FIG. 7 is a perspective view of another exemplary pellet-fired heating system 210 showing another exemplary configuration of radiators 214A, 214B. In relation to pellet system 10 described above, reference characters identifying like elements have been incremented by 200. Here, the vertical arrangement of radiators 214A, 214B and the locations of discharge outlets 218A, 218B may promote a lateral heating direction. Pellet system 210 may be suitable for use as or integration into a fireplace or an outdoor space heater for example. Pellet system 210 may include combustion chamber 212, cover 215, a conveyor (not shown) and a blower (not shown).

Radiators 214A, 214B (and their associated internal passages) may have respective first straight portions 224A, 224B, bends 226A, 226B and second straight portions 228A, 228B disposed series. In some embodiments, first straight portions 224A, 224B may be substantially parallel to each other. In some embodiments, second straight portions 228A, 228B may be substantially parallel to each other. In some embodiments, first straight portion 224A may be substantially parallel to second straight portion 228A. Similarly, first straight portion 224B may be substantially parallel to second straight portion 228B. Radiators 214A, 214B and their associated internal passages may each define a zig-zag pattern extending substantially vertically. Radiators 214A, 214B may each have perforated straight portions that are connected in series and that are oriented about 180° apart. In some embodiments, radiators 214A, 214B may be laterally and vertically offset from each other to provide an increased laterally-facing frontal heating area.

FIG. 8 is a perspective view of another exemplary pellet-fired heating system 310 showing another exemplary configuration radiators 314A, 314B. In relation to pellet system 10 described above, reference characters identifying like elements have been incremented by 300. Here, the vertical arrangement of radiators 314A, 314B and the locations of discharge outlets 318A, 318B may also promote a lateral heating direction. Pellet system 310 may be suitable for use as or integration into a fireplace or an outdoor space heater for example. Pellet system 310 may include combustion chamber 312, cover 315, a conveyor (not shown) and a blower (not shown).
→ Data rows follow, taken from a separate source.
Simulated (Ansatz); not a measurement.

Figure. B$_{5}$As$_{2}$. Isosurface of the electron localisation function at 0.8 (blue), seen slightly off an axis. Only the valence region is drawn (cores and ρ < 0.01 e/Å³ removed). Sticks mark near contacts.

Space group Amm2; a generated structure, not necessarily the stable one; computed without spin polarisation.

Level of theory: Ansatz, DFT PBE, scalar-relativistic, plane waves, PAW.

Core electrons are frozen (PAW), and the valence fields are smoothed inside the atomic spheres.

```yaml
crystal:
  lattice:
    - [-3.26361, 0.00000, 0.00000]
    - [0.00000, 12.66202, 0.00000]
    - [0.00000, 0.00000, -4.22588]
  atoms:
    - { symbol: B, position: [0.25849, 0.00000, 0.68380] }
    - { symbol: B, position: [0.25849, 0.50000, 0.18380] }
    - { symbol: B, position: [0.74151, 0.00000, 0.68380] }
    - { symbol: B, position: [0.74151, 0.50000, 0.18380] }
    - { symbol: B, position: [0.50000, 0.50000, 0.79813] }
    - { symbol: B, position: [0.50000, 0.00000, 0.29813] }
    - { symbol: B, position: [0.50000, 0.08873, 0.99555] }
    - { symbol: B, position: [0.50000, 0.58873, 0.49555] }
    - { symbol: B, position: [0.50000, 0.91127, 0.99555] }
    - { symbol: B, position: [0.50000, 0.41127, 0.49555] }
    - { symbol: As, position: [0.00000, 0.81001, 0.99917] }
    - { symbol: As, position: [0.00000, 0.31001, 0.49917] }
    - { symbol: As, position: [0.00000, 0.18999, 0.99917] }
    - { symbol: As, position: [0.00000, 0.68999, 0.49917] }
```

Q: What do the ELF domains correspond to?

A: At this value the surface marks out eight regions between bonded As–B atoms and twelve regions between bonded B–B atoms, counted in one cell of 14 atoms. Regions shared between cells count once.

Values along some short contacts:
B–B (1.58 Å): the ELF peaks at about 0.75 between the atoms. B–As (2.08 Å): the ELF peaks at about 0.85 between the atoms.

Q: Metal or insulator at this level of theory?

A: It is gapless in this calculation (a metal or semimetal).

Radiators 314A, 314B (and their associated internal passages) may have respective first straight portions 324A, 324B, bends 326A, 326B and second straight portions 328A, 328B disposed series. In some embodiments, first straight portions 324A, 324B may be substantially perpendicular to each other. In some embodiments, second straight portions 328A, 328B may be substantially perpendicular to each other. In some embodiments, first straight portion 324A may be substantially perpendicular to second straight portion 328A. Similarly, first straight portion 324B may be substantially perpendicular to second straight portion 328B. Radiators 314A, 314B and their associated internal passages may each define a zig-zag pattern extending substantially vertically from combustion chamber 12. Radiators 314A, 314B may each have perforated straight portions that are connected in series and that are oriented about 90° apart. In some embodiments, radiators 314A, 314B may be laterally offset from each other to provide an increased laterally-facing frontal heating area.

FIG. 9 is a perspective view of another exemplary pellet-fired heating system 410 including valve 450 disposed inside combustion chamber 412. Valve 450 is shown separately of the rest of pellet system 410 as an inset in FIG. 9. In relation to pellet system 10 described above, reference characters identifying like elements have been incremented by 400. Optional valve 450 or other functionally similar device may be incorporated in any systems described herein. Pellet system 410 may include combustion chamber 412, cover 415, hopper 434, a conveyor (not shown) and a blower (not shown). Cover 415 may be secured in place via one or more threaded fasteners.

Valve 450 may be operable (e.g., actuatable) to adjust the proportions of the combustion gas respectively received (e.g., pushed) into first radiator 414A and second radiator 414B. In some embodiments, valve 450 may include baffle 452 movably mounted inside of combustion chamber 412. For example, baffle 452 may be rotatable about pivot pin 454 that may be engaged with cover 415. Slide pin 456 may be attached to baffle 425 and movably received through slot 458 defined in cover 415. Slot 458 may have an arcuate shape having a center substantially coaxial with pivot pin 454 so that movement of slide pin 456 along slot 458 may cause rotational movement of baffle 452 as represented by arrow V.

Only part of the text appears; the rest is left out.